I have found for several times the following guidelines for getting the power spectrum of an audio signal:
- collect N samples, where N is a power of 2
- apply a suitable window function to the samples, e.g. Hanning
- pass the windowed samples to an FFT routine – ideally you want a real-to-complex FFT but if all you have a is complex-to-complex FFT then pass 0 for all the imaginary input parts
- calculate the squared magnitude of your FFT output bins (re * re + im * im)
- (optional) calculate 10 * log10 of each magnitude squared output bin to get a magnitude value in dB
- Now that you have your power spectrum you just need to identify the peak(s), which should be pretty straightforward if you have a reasonable S/N ratio. Note that frequency resolution improves with larger N. For the above example of 44.1 kHz sample rate and N = 32768 the frequency resolution of each bin is 44100 / 32768 = 1.35 Hz.
But… why do I need to apply a window function to the samples? What does that really means?
What about the power spectrum, is it the power of each frequency in the range of sample rate? (example: windows media player visualizer of sound?)

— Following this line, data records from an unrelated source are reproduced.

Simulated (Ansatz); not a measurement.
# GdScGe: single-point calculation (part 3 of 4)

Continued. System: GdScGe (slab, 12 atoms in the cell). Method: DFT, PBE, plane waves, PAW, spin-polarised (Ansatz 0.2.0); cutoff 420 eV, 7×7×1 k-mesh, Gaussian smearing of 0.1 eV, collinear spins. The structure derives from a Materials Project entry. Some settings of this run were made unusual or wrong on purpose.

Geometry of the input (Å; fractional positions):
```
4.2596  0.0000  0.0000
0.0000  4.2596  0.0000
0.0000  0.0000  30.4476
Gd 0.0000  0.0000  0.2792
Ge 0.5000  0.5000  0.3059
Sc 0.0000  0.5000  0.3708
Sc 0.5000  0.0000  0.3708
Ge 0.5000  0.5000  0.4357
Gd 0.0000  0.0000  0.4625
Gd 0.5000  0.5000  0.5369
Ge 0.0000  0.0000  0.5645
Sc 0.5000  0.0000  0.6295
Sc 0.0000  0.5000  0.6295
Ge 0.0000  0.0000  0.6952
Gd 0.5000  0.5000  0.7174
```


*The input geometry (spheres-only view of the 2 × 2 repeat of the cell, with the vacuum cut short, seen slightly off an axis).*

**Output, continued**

As @cyco130 says, your samples are already windowed by a rectangular function. Since a Fourier Transform assumes periodicity, any discontinuity between the last sample and the repeated first sample will cause artefacts in the spectrum (e.g. “smearing” of the peaks). This is known as spectral leakage. To reduce the effect of this we apply a tapered window function such as a Hann window which smooths out any such discontinuity and thereby reduces artefacts in the spectrum.